Lucia ( Crochet Jane ;) ) posted a code fix for the trailing slashes problem (If you ain't subscribed to Lucia's blog, there is just something wrong with you).
The Duplicate Page Problem
Basically the problem is this. If your blog will accept http://yourblogdomain.tld/some-post/
and also accept
http://yourblogdomain.tld/some-post
(the first has a trailing slash and the second doesn't), then you are dividing your link juice between "two" identical pages, and Google has to figure out which one they want to use. They might decide on the one you wish they hadn't.
Lets say you are getting oodles of links to the without slashes one, and Google notices that all of your internal links go to the with slashes one. Well, they could decide to prefer the one you are linking to and thus rank your page according to it's link juice and not the one everyone else is linking to.
That's a bad thing. Trust me. Or ask Lucia, she'll tell you the same thing and she has a more trust able face than me.
The Redirection Solution
So, she posted some code you can put into your blog theme's header.php template that will issue a 301 redirect to the trailing slash version of the page if anyone tries to load the no trailing slash version. A 301 redirect is a "Permanently Moved" redirect which tells Google (and anyone else) that they should stop using the page they tried to use and use this other one instead.
So now when Google finds a link to
http://yourblogdomain.tld/some-post (no slash)
they will get the 301 redirection to
http://yourblogdomain.tld/some-post/ (with slash)
and they will automatically start preferring that version. They will also take and Link Love to the no slash page and apply it to the slash page instead, which means that it gets ranked no matter how anyone links to it.

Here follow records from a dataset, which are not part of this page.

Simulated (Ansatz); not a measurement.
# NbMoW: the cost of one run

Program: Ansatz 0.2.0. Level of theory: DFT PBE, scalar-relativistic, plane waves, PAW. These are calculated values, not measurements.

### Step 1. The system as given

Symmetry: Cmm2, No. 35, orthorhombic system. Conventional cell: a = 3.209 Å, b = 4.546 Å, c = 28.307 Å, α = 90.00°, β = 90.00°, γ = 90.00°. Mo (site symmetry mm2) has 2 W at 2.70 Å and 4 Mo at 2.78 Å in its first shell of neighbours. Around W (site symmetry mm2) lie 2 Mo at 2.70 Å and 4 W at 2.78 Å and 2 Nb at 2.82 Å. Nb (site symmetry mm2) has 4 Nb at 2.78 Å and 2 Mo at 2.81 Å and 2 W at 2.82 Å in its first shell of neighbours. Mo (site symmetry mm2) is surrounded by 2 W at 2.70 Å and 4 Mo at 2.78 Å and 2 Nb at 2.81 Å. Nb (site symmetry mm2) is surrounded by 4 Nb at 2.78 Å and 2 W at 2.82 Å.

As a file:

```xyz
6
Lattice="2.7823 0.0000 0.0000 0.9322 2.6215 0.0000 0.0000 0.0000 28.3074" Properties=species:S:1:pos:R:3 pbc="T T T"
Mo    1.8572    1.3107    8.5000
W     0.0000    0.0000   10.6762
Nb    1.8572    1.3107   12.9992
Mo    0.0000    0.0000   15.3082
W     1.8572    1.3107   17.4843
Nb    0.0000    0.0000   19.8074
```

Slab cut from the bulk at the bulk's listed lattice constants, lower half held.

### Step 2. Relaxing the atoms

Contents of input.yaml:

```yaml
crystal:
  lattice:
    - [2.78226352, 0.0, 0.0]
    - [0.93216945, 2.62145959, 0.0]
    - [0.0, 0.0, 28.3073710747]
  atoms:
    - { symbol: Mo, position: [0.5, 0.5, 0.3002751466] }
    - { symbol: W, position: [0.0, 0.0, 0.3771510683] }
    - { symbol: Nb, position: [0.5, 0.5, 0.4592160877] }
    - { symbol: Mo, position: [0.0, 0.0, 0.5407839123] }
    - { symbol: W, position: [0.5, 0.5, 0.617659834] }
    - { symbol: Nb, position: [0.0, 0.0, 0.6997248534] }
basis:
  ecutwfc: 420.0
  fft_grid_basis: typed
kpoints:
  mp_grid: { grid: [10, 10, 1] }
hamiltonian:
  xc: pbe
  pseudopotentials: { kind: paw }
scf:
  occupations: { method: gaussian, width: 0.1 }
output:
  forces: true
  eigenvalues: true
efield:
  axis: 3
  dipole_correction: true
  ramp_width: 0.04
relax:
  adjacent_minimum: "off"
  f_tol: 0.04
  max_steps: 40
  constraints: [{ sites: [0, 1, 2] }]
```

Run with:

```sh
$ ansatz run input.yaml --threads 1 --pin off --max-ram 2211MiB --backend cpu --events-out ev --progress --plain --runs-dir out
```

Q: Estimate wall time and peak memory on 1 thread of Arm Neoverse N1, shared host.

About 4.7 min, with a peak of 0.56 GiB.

You have options now. You can visit Lucia and get her code (which is my recommendation), or if you are not comfortable with modifying your template files (it is easy though), you can try using the Permalink Redirect Plugin. I've not tried it myself, but I saw a recommendation for it from John Godley, and that's good enough for me.
Another Redirection Fix
Incidentally, there is an identical problem at the other end of your URIs. Namely it's the whole www. or not thing. If some links go to
http://www.yourblogdomain.com/
and others go to
http://yourblogdomain.com/
it can cause the same problem. John Godley has a redirection plugin that lets you manage all kinds of cool redirections from your dashboard. One of the configuration options is to either force or strip the www from requests through a 301 redirection.
Pretty cool, huh? And that's only a tiny bit of what it does.